Curious

I admit that I am curious.    In fact, I kind of like that I am.   I am curious about many things:  my garden and the gardens of friends,  the shape of the edge of water, the feel of my cup of tea.    I am especially curious about people.   I watch them, I absorb them as they sit down on the bus, I smile as I watch them crowd around my pond searching for elusive fish.

It is the kind of curiosity that draws me into the kind of open-hearted awareness I increasingly experience.    This combination of curiosity and awareness is something I commonly experience with people, plants and rocks.    People are at the top of my list.

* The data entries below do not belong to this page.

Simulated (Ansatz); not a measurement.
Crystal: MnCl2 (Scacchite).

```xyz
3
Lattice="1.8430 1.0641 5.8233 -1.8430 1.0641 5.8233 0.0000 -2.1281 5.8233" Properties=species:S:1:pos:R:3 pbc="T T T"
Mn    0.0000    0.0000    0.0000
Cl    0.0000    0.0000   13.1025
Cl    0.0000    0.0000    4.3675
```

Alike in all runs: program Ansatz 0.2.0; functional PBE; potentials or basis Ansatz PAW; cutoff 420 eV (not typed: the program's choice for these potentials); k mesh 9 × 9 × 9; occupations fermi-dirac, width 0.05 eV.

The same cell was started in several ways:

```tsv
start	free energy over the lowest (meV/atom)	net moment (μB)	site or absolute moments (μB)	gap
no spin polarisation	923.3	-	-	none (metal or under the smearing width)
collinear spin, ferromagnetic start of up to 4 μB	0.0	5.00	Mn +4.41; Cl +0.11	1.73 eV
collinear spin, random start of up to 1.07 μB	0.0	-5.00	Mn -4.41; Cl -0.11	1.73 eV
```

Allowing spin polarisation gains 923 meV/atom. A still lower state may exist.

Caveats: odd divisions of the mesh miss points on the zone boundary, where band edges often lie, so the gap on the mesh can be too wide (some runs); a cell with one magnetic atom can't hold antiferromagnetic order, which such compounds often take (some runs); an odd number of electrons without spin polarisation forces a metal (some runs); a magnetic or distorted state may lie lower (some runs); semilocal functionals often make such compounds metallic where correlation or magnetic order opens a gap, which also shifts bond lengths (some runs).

I sat last evening with a lovely friend in a quiet sidewalk cafe in St. Paul, and I was swept here and there with curiosity as I listened to her.    It became such a pleasant, aware time.    Earlier, I sat in a concert hall and was curious about a piece of music I had never heard before.   My curiosity allowed me to be transformed by a weaving disharmony that carried me through a labyrinth of new musical awareness.    It was thrilling.

I am aware that I routinely invite others into the world of curiosity.    I encourage them to be curious about me as I am about them.    I know that this may have some unfavorable aspects of ego-building in it.    But I am also inviting them into a relationship built on curiosity and awareness, theirs and mine.     I too am curious and want them to be with me.

It is a dance of curiosity and awareness.    It is a dance that always requires a partner, whether it be a person, plant or rock.    We lean toward one another in an exchange of curiosity that easily morphs into awareness.

I have often encouraged my son to be curious, especially when I hear something like, “I don’t care about that.”   I  am myself learning the meaning of my own words.    I don’t think I fully understood the invitation I was offering and promoting.

I encourage others to be curious about many wonderful things:   school, retirement, gardening, friends, the world.   I often remind myself that it is time for me  to be mindful.    How much more exciting, energizing and effective to remind myself to be curious.